Why Service-Oriented Architecture makes sense

Posted on May 8, 2011

Service-Oriented Architecture (SOA) has been around for a long time, but in the last years it has started to become the obvious solution to many problems: where RPC, and CORBA are unwieldy, and big entreprisey J2EE apps communicating with SOAP are a pain to work with, web apps using JSON are a godsend.

Technical advantages

In my opinion, a big advantage SOA brings is the possibility of designing your information architecture using sensible software patterns, leading to many advantages:

  • tight cohesion: information that belongs together is managed together within the same service;
  • loose coupling: since the information architecture is designed to leverage interoperable services, you can upgrade portions of your information architecture without impacting other sections;
  • separation of concerns and encapsulation: each service provides authoritative information in a designated area. The interface is clearly specified to maintain compatibility, and the internal implementation is free to adapt to the circumstances (e.g. new tax laws);
  • testability: each service can be developed, tested, and improved independently. As you probably know, dividing complex problems into small manageable pieces leads to higher quality, as testability increases and complexity is reduced;
  • availability: service failover can be managed according to criticality. Critical services can be heavily redundant, whereas “nice to have” services will simply provide a degraded service on failure;
  • future-proofness: services can be reused once implemented, but more importantly, they can also be moved without significantly impacting the entire architecture. In an era where commoditized cloud platforms are being leveraged so IT departments can focus on delivering business value, it makes little sense to lock your software into your own hardware;
  • business value: using the various services as basic “information components”, it is possible to recombine them into specialized tools tailored to business processes. Instead of having to deal with a hodgepodge of incompatible tools and munging data through Excel and Access (or by hand), employees can be empowered with tools specially adapted to their jobs. And given the SOA nature of the information architecture, information entered or manipulated with these tools is immediately available to other services and tools: no duplication, no propagation latency.

Business advantages

As mentioned above, a service-oriented information architecture can reduce technical risk and overhead, as the redundancy of each service is adapted to its criticality. But SOA also reduces business risk: implementing large projects with a big bang methodology is quite a risky bet. This very reason makes ERP switches (or even updates!) treacherous, because it’s an all or nothing affair: you cannot “half implement” and ERP system.

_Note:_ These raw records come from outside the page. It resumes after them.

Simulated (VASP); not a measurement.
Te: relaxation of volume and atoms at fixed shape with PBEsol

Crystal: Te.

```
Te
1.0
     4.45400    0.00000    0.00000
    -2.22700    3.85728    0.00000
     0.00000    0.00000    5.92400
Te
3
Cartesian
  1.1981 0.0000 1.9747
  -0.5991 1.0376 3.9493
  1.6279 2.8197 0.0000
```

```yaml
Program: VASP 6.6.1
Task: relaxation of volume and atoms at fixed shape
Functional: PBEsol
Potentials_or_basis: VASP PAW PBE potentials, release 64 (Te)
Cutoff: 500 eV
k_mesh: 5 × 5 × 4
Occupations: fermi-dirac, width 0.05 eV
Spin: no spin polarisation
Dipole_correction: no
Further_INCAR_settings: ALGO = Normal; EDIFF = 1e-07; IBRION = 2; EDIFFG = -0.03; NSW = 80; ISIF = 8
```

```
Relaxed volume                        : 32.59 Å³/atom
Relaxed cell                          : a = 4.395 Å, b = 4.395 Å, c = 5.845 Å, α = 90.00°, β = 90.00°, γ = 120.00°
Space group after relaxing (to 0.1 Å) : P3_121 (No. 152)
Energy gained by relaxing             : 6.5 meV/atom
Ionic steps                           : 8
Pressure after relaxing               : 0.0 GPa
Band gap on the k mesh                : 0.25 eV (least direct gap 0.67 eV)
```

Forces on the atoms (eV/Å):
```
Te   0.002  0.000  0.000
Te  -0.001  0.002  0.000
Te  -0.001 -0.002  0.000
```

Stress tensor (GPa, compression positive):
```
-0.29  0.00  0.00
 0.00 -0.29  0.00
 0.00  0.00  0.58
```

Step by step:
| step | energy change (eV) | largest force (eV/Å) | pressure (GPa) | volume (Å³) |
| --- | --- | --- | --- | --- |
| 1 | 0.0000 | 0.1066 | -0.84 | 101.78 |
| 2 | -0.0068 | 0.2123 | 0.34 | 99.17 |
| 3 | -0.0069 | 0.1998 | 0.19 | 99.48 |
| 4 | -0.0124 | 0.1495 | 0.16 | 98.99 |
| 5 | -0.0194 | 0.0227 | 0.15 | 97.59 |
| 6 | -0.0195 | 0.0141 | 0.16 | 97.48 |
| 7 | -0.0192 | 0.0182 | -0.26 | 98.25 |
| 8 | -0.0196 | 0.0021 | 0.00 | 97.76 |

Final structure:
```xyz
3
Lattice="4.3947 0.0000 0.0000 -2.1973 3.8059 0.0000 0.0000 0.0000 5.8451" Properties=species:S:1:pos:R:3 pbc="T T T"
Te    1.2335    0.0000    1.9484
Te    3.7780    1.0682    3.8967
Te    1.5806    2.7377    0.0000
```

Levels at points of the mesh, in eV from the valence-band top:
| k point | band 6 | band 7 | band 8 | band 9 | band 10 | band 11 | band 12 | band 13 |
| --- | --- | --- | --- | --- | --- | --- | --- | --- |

In contrast, SOA enables you to take a much more gradual approach that Martin Fowler calls the StranglerApplication:

gradually create a new system around the edges of the old, letting it grow slowly over several years until the old system is strangled.

This approach, applied to a service-oriented information architecture, means you can start with implementing one service after the other and interconnecting them, until there is no need for the old system. By dividing the changeover into manageable components, you will not only reduce the complexity of the final system, but you can also involve end users and other stakeholders more efficiently throughout the development process (putting in place a tight feedback loop encouraged by agile methodologies, to ensure the final product meets end user needs, and to benefit from their immediate buy-in).

Finally, SOA provides much more flexibility and avoids vendor lock-in: as services can be replaced independently (as long as they implement the specified interface), one vendor’s service can be replaced for another’s, or developed in-house (if your needs have evolved beyond market offerings). If, on the other hand, you have a monolithic ERP containing all of your information, business rules, and processes, you’ll be in a difficult situation if your vendor decides to suddenly jack up license and maintenance fees (or worse, goes bankrupt), or you need a specialized application layer that can only be developed by said vendor…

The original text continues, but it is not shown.